Sunday, August 12, 2018

Texas loses an organic gardening giant


Gardeners and nature lovers are mourning the death today of Malcolm Beck, a beloved central and south Texas organic gardening guru. Malcolm began his career in sustainable agriculture as a family farmer in the 1950s, raising and selling organic produce near San Antonio, Texas. Later, he turned to helping others find alternatives to conventional agricultural methods and materials through his business, Garden-Ville. Malcolm was a prolific author and promoted sustainable horticulture and agriculture in his books: Garden-Ville Method, Lessons in Nature, TheSecret Life of Compost, Texas Organic Vegetable Gardening, Texas Bug Book: The Good, The Bad, and The Ugly, and numerous other titles.

I had the honor to write a feature story about Malcolm in 2006 for the San Antonio Express News. I’ve posted the article below. Malcolm was a treasure and he will be missed.

Malcolm Beck Says Soil Holds Cure for Climate
October 14, 2006
San Antonio Express-News


San Antonio took a double shot this year when tenacious drought collided with one of the hottest summers on record. Living with severe water restrictions is no fun, but what we experienced this summer may just be a small taste of the future. While the scientists and pundits huddle in think tanks trying to decide how to save the planet, one San Antonio man seems to have the answers to how we can patch up Mother Earth and make global warming a fading memory.

Malcolm Beck, founder of Garden-Ville, understands nature. A tall, lanky man with white hair and beard, he could double as a lean Santa Claus. He walks briskly as he talks, nonstop, pointing out massive piles of compost and mulches at various stages of "readiness." He worries about the difficulties that lie ahead if the powers that be can't find a way to get us out of our global crisis.

"We've got the knowledge now to understand nature," he affirms, "but we're not using it to understand nature. We're using it to try to improve nature. We can't improve what the master designer put together. It will come back to haunt us."

Beck faults the misuse of our soils as the primary cause of our environment-gone-awry: "Our biggest problem worldwide is that most of our farmland no longer has the organic matter for life and energy it once had." According to Beck, the farmlands across the United States originally had an organic content of 30 percent to 80 percent. Today, most farmland is down to 20 percent or less of what it should be.

"This is a drop in organic content of between 70 to 90 percent in 60 years," says Beck.

What does losing organic matter have to do with global warming? Beck believes that this erosion of the topsoil causes the runoff of water into our lakes and streams, where it is lost forever. "This thinner layer of topsoil can't hold and trap water, leaving barren subsoil. Since this subsoil cannot support plant life and because plants hold water in the soil and capture carbon dioxide from the air, the earth is left with an overabundance of carbon dioxide in the atmosphere and soils that cannot sustain life," explains Beck.

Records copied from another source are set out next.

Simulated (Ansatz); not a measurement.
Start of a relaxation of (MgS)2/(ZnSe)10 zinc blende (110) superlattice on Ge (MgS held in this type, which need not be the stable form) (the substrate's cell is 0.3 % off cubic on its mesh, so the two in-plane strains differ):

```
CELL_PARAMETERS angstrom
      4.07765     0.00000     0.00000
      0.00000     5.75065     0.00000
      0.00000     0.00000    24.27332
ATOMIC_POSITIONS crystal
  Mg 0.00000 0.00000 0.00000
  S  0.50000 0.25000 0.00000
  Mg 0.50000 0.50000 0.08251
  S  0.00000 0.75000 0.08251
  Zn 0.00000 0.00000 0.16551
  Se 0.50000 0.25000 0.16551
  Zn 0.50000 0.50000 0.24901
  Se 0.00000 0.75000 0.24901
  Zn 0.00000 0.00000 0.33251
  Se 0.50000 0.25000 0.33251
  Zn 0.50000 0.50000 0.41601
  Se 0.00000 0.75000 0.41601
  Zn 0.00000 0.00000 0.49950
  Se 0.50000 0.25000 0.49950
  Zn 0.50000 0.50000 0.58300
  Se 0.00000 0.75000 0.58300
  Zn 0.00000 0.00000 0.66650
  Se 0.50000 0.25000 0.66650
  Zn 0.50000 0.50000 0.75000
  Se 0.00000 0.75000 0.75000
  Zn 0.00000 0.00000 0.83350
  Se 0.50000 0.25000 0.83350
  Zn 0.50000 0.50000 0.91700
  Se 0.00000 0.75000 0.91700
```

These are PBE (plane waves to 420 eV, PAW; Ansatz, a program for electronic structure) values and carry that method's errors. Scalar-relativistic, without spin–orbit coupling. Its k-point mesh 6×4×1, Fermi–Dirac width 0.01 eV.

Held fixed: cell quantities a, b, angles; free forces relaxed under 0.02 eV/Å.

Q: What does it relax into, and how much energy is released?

Retired Marine Lt. Col. William Holmberg, steering-committee member of the Sustainable Energy Coalition and former scientist with the Environmental Protection Agency, confirms that "all we need to do to offset the carbon dioxide we are putting into the atmosphere each year from burning transportation fuels is to increase the organic content of our farmland just one-tenth of 1 percent each year."

Beck and Holmberg have worked together and agree that "conservation tillage, "especially "no-till" farming and the use of mulch and compost, will provide the necessary organic content to sufficiently decrease the carbon dioxide in the atmosphere to safer levels. The liberal use of compost accomplishes more than reconstituting the earth's soil. Composting also conserves water. Healthy soil and water conservation are two ends of the same stick, and Beck believes that this summer's water crisis could have been averted if our soils were healthy.

"A mulch layer of leaves, twigs, grass, compost or any organic material from man's waste stream will protect the soil from the baking sun and drying winds. The mulch holds heavy rains in place until they soak in. This prevents floods and soil erosion," Beck says, adding, "Even though organic-rich soil can absorb and hold more water, plants grown in organic-rich soil actually require less water to grow.”

It's little wonder that Beck has become known as the compost "king" of South Texas. Bob Webster, local radio talk show host and owner of Shades of Green Nursery, has observed Beck for many years.

"Malcolm started out as the area's first organic farmer," says Webster. "He worked on building his soils and fields until his organic crops were better than any conventional crops around. He eventually got into making compost and his compost got such a reputation that people started wanting to buy it from him."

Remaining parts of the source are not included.